Iterate with Experts

The best Data Cards are created over iterations, and with the input of diverse voices. It helps to engage subject matter experts, specialized job roles, and plan at least two rounds of review or feedback to get your Data Card right.

Data Cards are transparency artifacts that emphasize information and context that shape the data, but cannot be inferred from the dataset directly. Framing explanations and rationales about essential transparency topics (such as provenance, representation, usage and fairness) are harder to answer than technical documentation because they can be interpretive and have specific socio-cultural contexts.

Ask for documents.

For historical datasets or large projects which involve multiple stakeholders, answers may be distributed across documents and in the working memory of collaborators – much of which would never have made it to documentation.

Ask your collaborators for answers, and rely on multiple sources of information for the truth.

The Relative Movie Attributes Data Card aggregates content from at least three distinct sources related to the dataset. In this case, the documents have been linked so interested readers can verify the accuracy of content and find out more information as needed.

Don't underestimate the time needed to fill out a Data Card.

Filling out technical fields and summarizing disparate documents into the Data Card can take a few hours. The work of framing, validating, and conducting additional analyses can take much longer.

Identify and involve experts and stakeholders early, and account for a few rounds of feedback.

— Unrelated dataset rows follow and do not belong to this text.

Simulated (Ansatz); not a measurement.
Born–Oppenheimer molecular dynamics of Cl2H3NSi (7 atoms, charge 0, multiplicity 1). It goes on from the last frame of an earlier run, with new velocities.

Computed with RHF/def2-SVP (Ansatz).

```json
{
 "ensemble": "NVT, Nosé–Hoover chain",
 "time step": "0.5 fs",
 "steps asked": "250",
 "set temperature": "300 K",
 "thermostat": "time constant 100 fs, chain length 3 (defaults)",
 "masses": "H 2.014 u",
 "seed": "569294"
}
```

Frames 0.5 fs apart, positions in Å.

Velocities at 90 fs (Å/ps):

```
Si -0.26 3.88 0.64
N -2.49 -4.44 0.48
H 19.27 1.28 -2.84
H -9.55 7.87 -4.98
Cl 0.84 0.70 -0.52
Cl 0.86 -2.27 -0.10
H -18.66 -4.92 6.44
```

When working with reviewers, the authors of the More Inclusive Annotated People (MIAP) Data Card found a significant number of unknown attributes, prompting additional analysis. While this was determined to be fairly typical of similar computer vision datasets, authors felt it was important to disclose their learnings. They worked with visualization experts and content writers who helped them translate a large table into a meaningful summary visualization, adding 2+ weeks to their timeline.